The Book I Wanted to Love but Had to Give Up Because I Still Can’t Take Vampires Seriously
The Gilda Stories by Jewelle Gomez
That Classic I’ve Always Been Meaning to Read
Herland by Charlotte Perkins Gilman (Dated but still worth the effort. As one of the first women to write about an all-female utopia/dystopia, you could call Charlotte Perkins Gilman one of the Mothers of the feminist speculative fiction genre).
The Book Which Had the Best Premise But Failed to Deliver
The Carhullan Army by Sarah Hall (A could-almost-be-real dystopian England? Check. The promise of a spunky and interesting protagonist? Check. A female-run community and army tucked away in the hillside? Check. A decent plot and realistic character development? No such luck).
The Most Surprising and Gratifying Visit to My Personal Bookshelf
Everything I Never Told You by Celeste Ng (I picked up this book for $8 in a Book Depository sale at least two years ago without knowing much about the story or the author. It was gathering dust until, desperate for a quick beach read before New Years, I grabbed it from the shelf. The Best Decision).

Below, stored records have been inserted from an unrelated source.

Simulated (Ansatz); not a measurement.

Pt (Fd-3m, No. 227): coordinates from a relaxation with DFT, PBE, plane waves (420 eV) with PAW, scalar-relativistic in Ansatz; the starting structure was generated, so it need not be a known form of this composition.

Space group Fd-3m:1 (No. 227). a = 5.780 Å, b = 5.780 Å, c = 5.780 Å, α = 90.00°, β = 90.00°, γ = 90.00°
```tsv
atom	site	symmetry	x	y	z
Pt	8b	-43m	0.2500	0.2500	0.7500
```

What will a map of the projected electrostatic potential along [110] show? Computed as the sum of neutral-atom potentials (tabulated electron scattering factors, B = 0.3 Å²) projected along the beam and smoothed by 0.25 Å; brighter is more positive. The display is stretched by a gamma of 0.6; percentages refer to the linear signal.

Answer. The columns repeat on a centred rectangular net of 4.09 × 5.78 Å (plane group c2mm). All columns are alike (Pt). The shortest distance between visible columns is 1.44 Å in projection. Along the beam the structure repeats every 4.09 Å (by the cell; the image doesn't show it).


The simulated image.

Reading My Way Through 2018
I know I’m going to be incredibly preoccupied with proposals and literature reviews and all that ethics stuff over the coming months, but I plan to keep reading voraciously. During my holiday I dedicated a couple of afternoons to exploring book blogs and websites (like LitHub, The Electric, and The Guardian) and updating my to-read list on Goodreads. This careful scouting and review reading is well worth the time. When I started my Masters I had very little idea of how to distinguish or even find (barring the major prizes) well-written and high quality women’s literature apart from physically getting the book and then reading it. Now, I have special skills.
In terms of forthcoming publications, my number one pick for 2018 is Circe by Madeline Miller, a retelling of the mythological life of the witch Circe from Homer’s Odyssey. I loved Miller’s rendition of the story of Achilles and Patroclus in The Song of Achilles (which won the Orange Prize for Fiction), so when I heard she was writing a novel of a similar style, but featuring a cast of dynamic female characters, I was (and still am) enthralled. In March, Meg Woltizer (a contemporary feminist writer) is also releasing a potentially thought-provoking work – The Female Persuasion, perhaps this generation’s The Women’s Room? The description gives off the sense that the novel will be deeply engaged with current feminist thought and attitudes. While I haven’t been particularly impressed with Wolitzer’s novels in the past (saying that, I have only read The Ten-Year Nap in full), this story could be engaging, especially since its central themes purport to be power and influence, womanhood and ambition.
I plan to spend more time with nonfiction this year. This month, Zadie Smith’s essay collection Feel Free comes out, and I am also fascinated to read I Am, I Am, I Am: Seventeen Brushes with Death by Maggie O’Farrell, and of course, Le Guin’s newest collection of essays titled No Time To Spare: Thinking About What Matters.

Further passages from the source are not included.